RE: Spark plug wire inductive pickup for RPM

That diode protects against revers voltage. The transistor operates in a starved condition which makes it more sensitive.  That is the reason the collector is normally at 5V. Note the resistor is dotted in as an option, you may want to eliminate it. At the times I write posts things may be glossed over. I just wrote your longer post and it was eliminated when my finger glanced over the pad.

RE: Spark plug wire inductive pickup for RPM

(OP)
Thanks very much for the explanation.  It occurred to me that the diode would protect against reverse voltage, but I'm not familiar with the downside of bringing the base to a negative voltage.  I thought that was no different than bringing it to ground.

I presume there's no downside to bringing the base to to high a positive voltage?

 

RE: Spark plug wire inductive pickup for RPM

(OP)
I think I may have found an answer to my questions by poking around on Google.  It looks like the BE junction will zener at something like -7V, and no need to limit positive voltage as long as collector current is limited.  

This is very interesting stuff, that I've always wanted to learn.  Maybe this is the time :)

 

RE: Spark plug wire inductive pickup for RPM

(OP)
Alrighty - a new (and now obvious) factoid was pointed out to me... No need to limit the positive voltage to the base with a diode - since the B-E junction IS a diode.

 

RE: Spark plug wire inductive pickup for RPM

[quote=ziploc]I don't see how the points closing could cause a second spark, but I could be wrong. Also, the time between the first and second set of pulses does not change with RPM.[/quote]

I find this all quite curious so set about modeling a very simple ignition circuit. See the attachment for circuit and results.
  • The battery is Vbatt and the series resistance limits the current in the coil to 3.5A (slightly lower than typical).
  • The coil is K1. It has a typical 1:100 ratio and fairly typical leakage and primary inductance (maybe a little lower).
  • The points are S2, driven with 50% duty at 260Hz. The condensor is C2 and is roughly typical value.
  • S3 is a hack to allow a small current in the secondary during the "charge" (points closed) phase. Without it I couldn't get the primary current to rise quick enough.
  • S1 is a very hacky model of the spark plug. It shorts to 5 Ohms when the voltage across it rises to 1120V. C1 then keeps it operating for a millisecond or so to simulate the ionisation effect.
The results show expected spark behaviour - at the moment the points open, the coil voltage shoots up to 1120kV at which point the spark plug operates (without the spark plug the secondary voltage reaches about 100kV). Spark plug voltage drops suddenly while it's operating, and the energy in the coil cycles until it dissipates.

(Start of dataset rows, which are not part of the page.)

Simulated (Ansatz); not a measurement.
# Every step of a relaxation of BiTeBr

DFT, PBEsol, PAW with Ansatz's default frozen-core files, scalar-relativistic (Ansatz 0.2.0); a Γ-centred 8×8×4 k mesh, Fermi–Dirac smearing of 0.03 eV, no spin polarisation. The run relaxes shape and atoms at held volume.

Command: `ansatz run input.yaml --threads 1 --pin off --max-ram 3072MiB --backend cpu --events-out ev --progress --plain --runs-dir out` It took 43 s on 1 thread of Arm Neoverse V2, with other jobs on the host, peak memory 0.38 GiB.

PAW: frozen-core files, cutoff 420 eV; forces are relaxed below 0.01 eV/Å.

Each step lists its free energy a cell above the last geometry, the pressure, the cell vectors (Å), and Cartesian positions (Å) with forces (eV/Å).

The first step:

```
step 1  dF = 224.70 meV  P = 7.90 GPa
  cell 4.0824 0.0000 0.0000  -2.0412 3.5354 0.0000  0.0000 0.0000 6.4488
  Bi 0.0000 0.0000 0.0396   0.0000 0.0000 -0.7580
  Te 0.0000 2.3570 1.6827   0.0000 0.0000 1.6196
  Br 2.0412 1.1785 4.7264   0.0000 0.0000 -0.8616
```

When the "ionisation" voltage falls below 880V and the spark "extinguishes", something interesting happens. The small amount of energy left in the coil now appears as a large voltage across the spark plug. It's not enough to "reignite" the spark, but it's still a good 1kV or so. Since there is no conduction, this second spark plug voltage oscillates until the energy is all dissipated. The point in time this happens is entirely dictated by the SPARK threshold voltage.

The circuit model has plenty of flaws, but I think it's plausible that it's demonstrating something realistic.

So I think you're quite correct - my original suggestion that the secondary ringing could be caused by the points reclosing is probably baloney. But perhaps it is the spark extinguishing that gives rise the second ringing? Once the arc is established, I wouldn't actually expect a lot of voltage across the plug. If there's still energy in the coil however, and the distributor has not disconnected the plug, then a significant plug voltage ringing is plausible.
 

RE: Spark plug wire inductive pickup for RPM

(OP)
That's very interesting.  If I'm understanding you correctly, you believe that the first pulse is the actual spark.  Then there's a significant gap, followed by ringing in the ignition circuit - not in the detection circuit.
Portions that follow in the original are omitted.